EXCLUSIVE: Muscat paid €120,000 in secret golden handshake

Maltese taxpayers have been billed a hefty €120,000 to pay for a secret golden handshake to disgraced former Prime Minister Joseph Muscat following his premature exit from politics in January 2020, The Shift can exclusively reveal.

After an investigation lasting over a year, which included several Freedom of Information (FOI) requests, The Shift has now established that Muscat, forced to resign after multiple corruption scandals involving his closest colleagues, walked away with a handsome one-time payment, dubbed ‘terminal benefits’, amounting to €120,128.40 – the equivalent of two years of his salary as prime minister.

On top of that, Muscat also continued to bank his parliamentary honoraria until October 2020, when he resigned his seat in parliament.

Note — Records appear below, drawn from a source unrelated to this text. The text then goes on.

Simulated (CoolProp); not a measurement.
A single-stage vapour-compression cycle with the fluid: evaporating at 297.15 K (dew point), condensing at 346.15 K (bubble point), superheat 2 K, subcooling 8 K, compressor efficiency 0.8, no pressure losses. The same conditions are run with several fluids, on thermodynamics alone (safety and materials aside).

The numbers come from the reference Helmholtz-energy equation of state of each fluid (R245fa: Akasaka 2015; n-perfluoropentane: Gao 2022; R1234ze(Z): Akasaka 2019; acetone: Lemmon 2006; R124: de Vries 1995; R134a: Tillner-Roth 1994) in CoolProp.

The OPM, and particularly the Cabinet Office led by former GWU deputy secretary-general Mario Cutajar, has stubbornly refused to divulge any details of the benefits awarded to the disgraced former prime minister and turned down multiple queries from the media as well as various FOI requests. Cutajar justified his refusals with the claim that this type of benefit is dictated by a Cabinet memo drawn up in 2004.

A ‘Terminal and Transitional Benefit’ scheme was introduced by the Nationalist administration in 2004 and approved by the Cabinet at the time. Although details were never published, it covers payments of benefits to former prime ministers, ministers, parliamentary secretaries and leaders of the opposition upon their resignation.

How these benefits are calculated and paid through the exchequer remains unknown. The Shift is informed that it entitles former holders of political office to a one-time payment amounting to a minimum of six months’ salary.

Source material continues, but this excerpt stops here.